Former Alexandria human rights director Stephen M. Levinson, who was fired from his post 10 days ago after sexual harassment charges were filed against him, has complained that city officials harassed and discriminated against him.

Levinson said in a complaint filed Tuesday with the federal Equal Employment Opportunity Commission that City Manager Vola Lawson and two other city employes "locked and barred" him from his office because they were politically opposed to his administration.

He also said that if a female administrator had committed some of the same acts of which he was accused, she would not have been fired.

" . . . No male can ever assume or carry out the proper roles and responsibilities in civil rights" if some of the allegations made against him can be used as a basis for dismissal, Levinson wrote in the complaint.

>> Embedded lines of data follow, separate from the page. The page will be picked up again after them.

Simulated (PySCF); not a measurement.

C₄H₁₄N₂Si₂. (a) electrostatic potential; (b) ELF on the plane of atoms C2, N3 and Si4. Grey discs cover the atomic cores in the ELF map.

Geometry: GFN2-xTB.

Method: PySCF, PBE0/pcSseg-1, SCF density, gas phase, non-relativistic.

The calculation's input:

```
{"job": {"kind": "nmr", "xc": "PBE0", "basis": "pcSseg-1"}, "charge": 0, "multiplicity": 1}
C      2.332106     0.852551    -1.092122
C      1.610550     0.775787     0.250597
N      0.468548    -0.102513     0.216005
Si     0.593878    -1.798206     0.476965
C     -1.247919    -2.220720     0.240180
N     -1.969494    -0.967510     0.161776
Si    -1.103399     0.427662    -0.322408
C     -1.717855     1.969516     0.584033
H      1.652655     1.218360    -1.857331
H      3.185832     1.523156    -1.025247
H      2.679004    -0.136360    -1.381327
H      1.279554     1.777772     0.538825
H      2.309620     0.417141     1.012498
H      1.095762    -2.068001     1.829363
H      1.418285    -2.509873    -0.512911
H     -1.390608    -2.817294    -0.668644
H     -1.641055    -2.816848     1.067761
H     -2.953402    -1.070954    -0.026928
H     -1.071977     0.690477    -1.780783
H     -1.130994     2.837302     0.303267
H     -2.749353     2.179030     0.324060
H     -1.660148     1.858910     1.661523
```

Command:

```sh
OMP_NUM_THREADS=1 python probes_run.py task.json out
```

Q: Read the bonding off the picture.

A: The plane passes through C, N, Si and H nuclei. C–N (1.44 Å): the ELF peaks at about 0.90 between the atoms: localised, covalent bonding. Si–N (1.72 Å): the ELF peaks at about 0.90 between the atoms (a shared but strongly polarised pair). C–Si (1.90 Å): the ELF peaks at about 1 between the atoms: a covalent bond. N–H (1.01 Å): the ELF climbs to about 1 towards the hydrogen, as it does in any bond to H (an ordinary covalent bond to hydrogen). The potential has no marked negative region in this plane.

Lawson said yesterday that Levinson's complaint listed "totally false and ridiculous" reasons for his dismissal, and was an attempt to turn a personnel matter into a "media circus."

She said Levinson was fired "because of serious and substantive charges of improper actions" that spanned most of his five-year tenure.

Levinson denied that he committed any of the sexual harassment actions that city officials say led to his dismissal. City officials allege that in two 1981 incidents Levinson kissed a city employe and had sexual relations in his office with a man who was dressed as a woman.

The officials charged that in 1984 Levinson tried to kiss his secretary and later touched her inappropriately and that he kissed a city job applicant. They also alleged that Levinson used his position to ask a potential job applicant for a date.

Philip J. Hirschkop, Levinson's attorney, said he had filed a complaint with the Alexandria Bar Association against Assistant City Attorney Nancy A. Bride, who he claimed aided Lawson and Assistant City Manager Rose Boyd in a "pattern of harassment."